On Wednesday mornings my company, McGuire Real Estate, has its weekly sales meeting. The new listings on Tuesday’s broker’s tour are discussed, mixed in with news on sales prices across town and other real estate-related topics. As we have moved through spring, agents sit in the meetings with looks of amazement on their faces as prices continue to go up at a shocking rate. I suspect this is the reaction of agents across town.
Aldo Congi, vice-president of sales at our company, heads up the sales meetings. In May, rolling his eyes and holding his head from shock and disbelief, Aldo commented on a recent sale at 3735 Cesar Chavez, between Dolores and Guerrero on the edge of Noe Valley. The property, a three-bedroom, one-bath condo with one parking space, was listed on the MLS as having 1,313 square feet. This block is a very busy section of Cesar Chavez that feeds onto both U.S. Highway 101 and Interstate 280. If you don’t know the location, take a moment to look on a map. Before you read further, guess at the sale price. I never would have guessed the correct amount. The condo’s asking price was $995,000. It sold for $1,313,000, at exactly $1,000 a square foot. Wow! Wow! And Wow again! It looks like the buyer had a sense of humor, and the seller laughed all the way to the bank.
A sale price of 25 percent or more over asking price is almost common today in many neighborhoods. It is important to note here that properties are regularly priced 25 percent under their market value.

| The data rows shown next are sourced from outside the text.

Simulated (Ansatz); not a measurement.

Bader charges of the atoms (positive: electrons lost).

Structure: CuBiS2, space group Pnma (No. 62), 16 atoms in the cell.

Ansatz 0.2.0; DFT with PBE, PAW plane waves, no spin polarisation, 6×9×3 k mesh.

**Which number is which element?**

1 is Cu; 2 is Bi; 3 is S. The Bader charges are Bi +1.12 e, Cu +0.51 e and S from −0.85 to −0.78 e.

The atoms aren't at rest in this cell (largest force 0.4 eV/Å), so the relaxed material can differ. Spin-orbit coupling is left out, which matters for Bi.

Yes, the Mission and Noe Valley are hot, but this is a busy location that is more than a few blocks from one of the corporate shuttles that create the golden eggs of San Francisco real estate. This sale made it more clear than ever that buyers are desperate to find homes in San Francisco, and they are willing to make hard choices to close a deal.
About this time I received an e-mail from a friend who read my May column in the Marina Times. My friend wrote, “I read your column and find it very informative, but a little depressing (if I was out there looking to buy). Think you need to do something to make prospective buyers feel they’d still have a chance.” I wrote back and told her, “Believe it or not I try to help buyers by providing information to help make the tough decisions necessary to buy a home.” The reality today is that the decisions buyers must make are not just “tough,” they are “really, really, really tough.”
Today the most important thing for buyers and sellers to know is that the federal government’s Consumer Financial Protection Bureau has come up with new mortgage disclosure forms that will affect every residential sale involving a loan, beginning August 2015. Federal law now requires an additional three-day delivery period and a three-day review period of the closing disclosures and loan estimates. Also, if there are changes, this will trigger another three-day review period.
The days of closing escrow on residential property in 15 or even 21 days are over when there is a mortgage involved. Closing escrow in 30 days or to be safe 45 days will become the rule after Aug. 1, 2015, if there is a loan. It is important for buyers who will be buying a home with a mortgage to check with their lender and their real estate agent now to find out exactly how this new law will affect them. One thing is certain: To avoid last-minute changes, buyer walk-throughs and review of all documents should be done well in advance of close of escrow. It is important to do everything possible to avoid delays.
Cash buyers have gained another edge up in the bidding process as a result of this new federal law. This is not good news for buyers in a city where escrows with cash sales close in as little as three days. Still, it is information everyone needs to know.
A possible work-around for some lucky buyers is to make a cash offer, close escrow, and then do an immediate refinance taking back the cash. Cash might come from a short-term loan from a retirement fund, family, or anywhere else where short-term money might be available. It is absolutely necessary to check with your lender to find out if it has a program to address this situation. If not, check with me and I will provide lenders who can help. In any case, it is also important that you follow IRS rules on short-term loans. Be sure to check with your accountant or tax attorney and your title company to make sure the correct loan documents are completed.
Here I would caution sellers to think twice before jumping on a cash offer just because it is cash. It is important for sellers to think closely about the terms of each offer received. Banks are still in the business of loaning money, and buyers are still just as eager to buy homes. Plus, the bulk of offers today come with a mortgage as part of the deal. Remember the bank’s money is good, too!
To end on a positive note, here are the words of one of my clients in response to a suggestion I made to look at a home in Mission Terrace near the freeway. “We are willing to compromise on things like yard size, number of bedrooms, bathrooms, ancient kitchens, etc., but not on air quality.” It is important to know your priorities. This will speed up the process of buying a home.
Also keep in mind the time honored real estate mantra: Location, location, location. Think positive: Remember that if you buy a smaller home it will cost less to maintain.